The Schrödinger equation as the basic model of atom physics descended as a heavenly gift to humanity in an act of godly inspiration inside the mind of Erwin Schrödinger in 1926.
But the gift showed to hide poison: Nobody could give the equation a physical meaning understandable to humans, and that unfortunate situation has prevailed into our time as expressed by Nobel Laureate Steven Weinberg (and here):
- In searching for an interpretation of quantum mechanics we seem to be faced with nothing but bad choices.
- My own conclusion (not universally shared) is that today there is no interpretation of quantum mechanics that does not have serious flaws, and that we ought to take seriously the possibility of finding some more satisfactory other theory, to which quantum mechanics is merely a good approximation.
Weinberg's view is a theme on the educated physics blogosphere of today:
- Testing Quantum Foundations With Atomic Clocks (Sabine)
- Lindblad equation can't solve any "problems" of quantum mechanics (Lubos)
Sabine agrees with Weinberg that "there are serious problems", while Lubos insists that "there are no problems".

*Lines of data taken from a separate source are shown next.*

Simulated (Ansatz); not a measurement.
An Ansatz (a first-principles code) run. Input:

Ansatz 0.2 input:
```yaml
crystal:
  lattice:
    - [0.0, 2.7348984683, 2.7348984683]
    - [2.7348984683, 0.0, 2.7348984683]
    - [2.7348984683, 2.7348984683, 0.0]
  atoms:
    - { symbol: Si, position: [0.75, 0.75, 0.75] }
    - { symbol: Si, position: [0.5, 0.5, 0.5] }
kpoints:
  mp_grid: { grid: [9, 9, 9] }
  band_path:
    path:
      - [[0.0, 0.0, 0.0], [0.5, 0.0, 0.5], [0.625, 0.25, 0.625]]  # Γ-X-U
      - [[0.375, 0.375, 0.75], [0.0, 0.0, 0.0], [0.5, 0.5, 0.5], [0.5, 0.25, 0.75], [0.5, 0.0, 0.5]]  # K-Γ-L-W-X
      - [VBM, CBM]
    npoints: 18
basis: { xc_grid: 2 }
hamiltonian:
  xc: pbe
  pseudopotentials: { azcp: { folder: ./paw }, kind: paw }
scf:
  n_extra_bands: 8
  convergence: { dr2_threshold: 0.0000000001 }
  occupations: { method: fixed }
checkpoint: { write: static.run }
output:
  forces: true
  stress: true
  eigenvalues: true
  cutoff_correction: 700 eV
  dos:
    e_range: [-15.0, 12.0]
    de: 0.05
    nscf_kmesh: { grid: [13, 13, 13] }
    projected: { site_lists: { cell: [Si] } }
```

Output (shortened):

There are two approaches to mathematical modelling of the physical world:
- Pick symbols to form a mathematical expression/equation and then try to give it a meaning.
- Have a meaningful thought and then try to express it as a mathematical expression/equation.
Schrödinger's equation was formed more according to 1. rather than 2. and has resisted all efforts to be given a physical meaning. Interpreting Schrödinger's equation has shown to be like interpreting the Bible as authored by God rather than human minds.
What makes Schrödinger's equation so difficult to interpret in physical terms, is that it depends on $3N$ spatial variables for an atom with $N$ electrons, while an atom with all its electrons seems to share experience in a common 3-d space. Here is how Weinberg describes the generalisation from $N=1$ in 3 space dimensions to $N>1$ in $3N$ space dimensions as "obvious":
- More than that, Schrödinger’s equation had an obvious generalisation to general systems.
Weinberg takes for granted that what "is obvious" does not have to be explained. But everything in rational physics needs rational argumentation and nothing "is obvious", and so this is where quantum mechanics branches off from rational physics. If what is claimed to be "obvious" in fact lacks rational argument, then it may simply be all wrong. The generalisation of Schrödinger's equation to $N>1$ fell into that trap, and that is the tragedy of modern physics.
There is nothing "obvious" in the sense of "frequently encountered" in the generalisation of Schrödinger's equation from 3 space dimensions to 3N space dimension, since it is a giant leap away from reality and as such utterly "non-obvious" and "never encountered" before.
In realQM I suggest a different form of Schrödinger's equation as a system in 3d with physical meaning.
There is nothing "obvious" in the sense of "frequently encountered" in the generalisation of Schrödinger's equation from 3 space dimensions to 3N space dimension, since it is a giant leap away from reality and as such utterly "non-obvious" and "never encountered" before.
In realQM I suggest a different form of Schrödinger's equation as a system in 3d with physical meaning.
PS Note how Weinberg describes the foundation of quantum mechanics:
- The first postulate of quantum mechanics is that physical states can be represented as vectors in a sort of abstract space known as Hilbert space.
- According to the second postulate of quantum mechanics, observable physical quantities like position, momentum, energy, etc., are represented as Hermitian operators on Hilbert space.
The idea that the notion of Hilbert space is central to quantum mechanics was supported by an idea that Hilbert space as a key ingredient in the "modern mathematics" created by Hilbert 1926-32 should be the perfect tool for "modern physics", an idea explored in von Neumann's monumental Mathematical Foundations of Quantum Mechanics. Here the linearity of Schrödinger's equation is instrumental and its many dimensions doesn't matter, but it appears that von Neumann missed the physics:
- I would like to make a confession which may seem immoral: I do not believe absolutely in Hilbert space no more. (von Neumann to Birkhoff 1935)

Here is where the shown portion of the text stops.